Introduction
Producer Consumer Problem is typical multi-process synchronization problem where both processes are sharing the shared fixed size buffer also referred as the queue.
Assume that one or more Producer is generating series of tasks and one or more Consumers are consuming the generated tasks for processing. Here Buffer or Queue is a shared place for both where Producer will add tasks and Consumer will remove and process the tasks.
Choosing the precise Queuing Collection mechanism is very important.
Typical Problems:
- Thread safe data access for Producer and Consumer
- Producer will keep adding elements to Queue regardless or Queue capacity
- Producer is not aware of the status of items being processed by Queue
- Consumer will run an infinite loop to see if items are available in queue to process
Background
The job of Producer is to generate the data and put into the queue at the same time consumer will attempt to remove data from queue and process further.
Possible Solution:
-
Use Thread Safe Queue Collection (See my article http://www.codeproject.com/Articles/1112510/TPL-Producer-Consumer-Pattern-Thread-Safe-Queue-Co)
-
Producer should discard the data or enter into sleep mode when queue size is full
- Consumer should go to sleep more when buffer is empty and resume its operation when elements are available in queue for processing
- Consumer should be notified to end processing when producer completes producing elements, and no more elements will be added to Queue
- (Optional) Consumer should raise notification to the producer as and when an item is removed from queue so that producer can start adding elements again (In case if Queue is full)

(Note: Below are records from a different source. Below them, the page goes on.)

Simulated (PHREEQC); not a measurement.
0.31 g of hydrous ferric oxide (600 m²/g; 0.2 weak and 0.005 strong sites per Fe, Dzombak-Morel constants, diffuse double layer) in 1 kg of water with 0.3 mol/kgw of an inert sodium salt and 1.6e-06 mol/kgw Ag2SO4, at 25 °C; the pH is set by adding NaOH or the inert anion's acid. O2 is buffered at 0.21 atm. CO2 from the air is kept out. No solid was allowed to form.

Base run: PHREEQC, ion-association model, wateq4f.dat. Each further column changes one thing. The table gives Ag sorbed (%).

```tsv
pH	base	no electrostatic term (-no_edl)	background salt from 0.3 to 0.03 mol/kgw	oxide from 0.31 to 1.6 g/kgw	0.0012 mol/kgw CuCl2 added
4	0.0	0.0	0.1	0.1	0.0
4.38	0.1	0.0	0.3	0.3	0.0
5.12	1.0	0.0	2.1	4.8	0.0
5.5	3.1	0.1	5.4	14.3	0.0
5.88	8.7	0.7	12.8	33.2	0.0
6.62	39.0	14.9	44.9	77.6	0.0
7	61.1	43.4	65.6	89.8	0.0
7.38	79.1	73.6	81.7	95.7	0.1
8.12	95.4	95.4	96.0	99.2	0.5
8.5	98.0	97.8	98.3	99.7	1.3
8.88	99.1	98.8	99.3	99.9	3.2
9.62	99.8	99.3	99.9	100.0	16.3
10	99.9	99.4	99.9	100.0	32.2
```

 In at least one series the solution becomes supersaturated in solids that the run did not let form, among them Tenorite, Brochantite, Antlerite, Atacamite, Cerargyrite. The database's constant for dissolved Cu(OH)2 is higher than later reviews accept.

Yes, there are multiple ways to implement above solution using Notification and locking and other .Net supported legacy classes. Can we go for Blocking Collection? Smooth simpler and proven implementation that was introduced in the .Net framework 4.0 onwards.
Use Thread Safe Queue Collection
BlockingCollection<T> is a thread-safe collection class that provides the following features: An implementation of the Producer-Consumer pattern. Concurrent adding and taking of elements from multiple threads. Optional maximum capacity. Insertion and removal operations that block when the collection is empty or full.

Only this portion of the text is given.